Announcement

Collapse
No announcement yet.
X
  • Filter
  • Time
  • Show
Clear All
new posts

  • Date Conversion

    Hello,

    I am trying to expend one data set with another data set by using the command "append using, keep (...)". However, I have realised that the "date" variable in both data sets do not have the same format. In the master data set the date is formatted as " 5 August 2020" while in the other data set it is formatted as "Sunday, 17th November 2019". I have realised that there seems a problem in expanding variable observations if they are not in the same format. It looks like the data entries for the dates are ignored when expanding the master data set. Can someone help with formatting "Sunday, 17th November 2019" into a proper date format for appending?

    Thank you.

  • #2
    I take it that expend and expand are typos for append: that's more than trivial because there is an expand process in Stata which is covered by the expand command.
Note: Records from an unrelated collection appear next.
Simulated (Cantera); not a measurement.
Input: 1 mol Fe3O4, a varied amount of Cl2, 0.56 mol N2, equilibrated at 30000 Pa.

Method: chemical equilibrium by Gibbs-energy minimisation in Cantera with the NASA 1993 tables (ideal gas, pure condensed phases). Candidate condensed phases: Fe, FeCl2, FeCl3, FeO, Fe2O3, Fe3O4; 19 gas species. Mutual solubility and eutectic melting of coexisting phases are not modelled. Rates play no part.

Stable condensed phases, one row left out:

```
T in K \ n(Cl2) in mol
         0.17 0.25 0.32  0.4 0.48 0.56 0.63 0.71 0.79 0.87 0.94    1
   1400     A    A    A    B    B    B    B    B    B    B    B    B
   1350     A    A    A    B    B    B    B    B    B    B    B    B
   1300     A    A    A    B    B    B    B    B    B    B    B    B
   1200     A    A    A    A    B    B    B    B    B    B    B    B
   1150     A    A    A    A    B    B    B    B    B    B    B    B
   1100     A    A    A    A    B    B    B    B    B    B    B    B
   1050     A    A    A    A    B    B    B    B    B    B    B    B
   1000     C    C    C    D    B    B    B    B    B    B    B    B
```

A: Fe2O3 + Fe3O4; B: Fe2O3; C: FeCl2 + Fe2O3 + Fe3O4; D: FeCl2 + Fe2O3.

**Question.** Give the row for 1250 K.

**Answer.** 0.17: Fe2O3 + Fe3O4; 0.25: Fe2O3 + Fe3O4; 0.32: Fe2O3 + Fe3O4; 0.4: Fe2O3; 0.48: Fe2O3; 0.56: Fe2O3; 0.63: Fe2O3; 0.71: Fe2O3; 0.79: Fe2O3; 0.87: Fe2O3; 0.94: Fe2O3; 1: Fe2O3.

    The word format is overloaded in computing. It can mean file format, data format (structure or layout), display format, .... Here I guess you mean something else, namely that your dates are string variables with weekday as preamble in one place but not in another. If so, that's soluble. Appending wouldn't work to put values in the same variable if the original variables were of quite different types.


    Code:
    clear
    input str26 problemdate
    "5 August 2020"
    "Sunday, 17th November 2019"
    end
    
    gen betterdate = daily(problemdate, "DMY")
    
    gen problemdate2 = substr(problemdate, strpos(problemdate, ",") + 1, .) if missing(betterdate)
    
    
    foreach el in st nd rd th {
      replace problemdate2 = subinstr(problemdate2, "`el'", "", .)
    }
    
    replace betterdate = daily(problemdate2, "DMY") if missing(betterdate)
    format betterdate %td
    order problemdate problemdate2 betterdate
    
    list
    
         +------------------------------------------------------------+
         |                problemdate        problemdate2   betterd~e |
         |------------------------------------------------------------|
      1. |              5 August 2020                       05aug2020 |
      2. | Sunday, 17th November 2019    17 November 2019   17nov2019 |
         +------------------------------------------------------------+
    Otherwise put, string dates such as "5 August 2020" are easy. But if your strings contain other elements you may need to strip those other elements out.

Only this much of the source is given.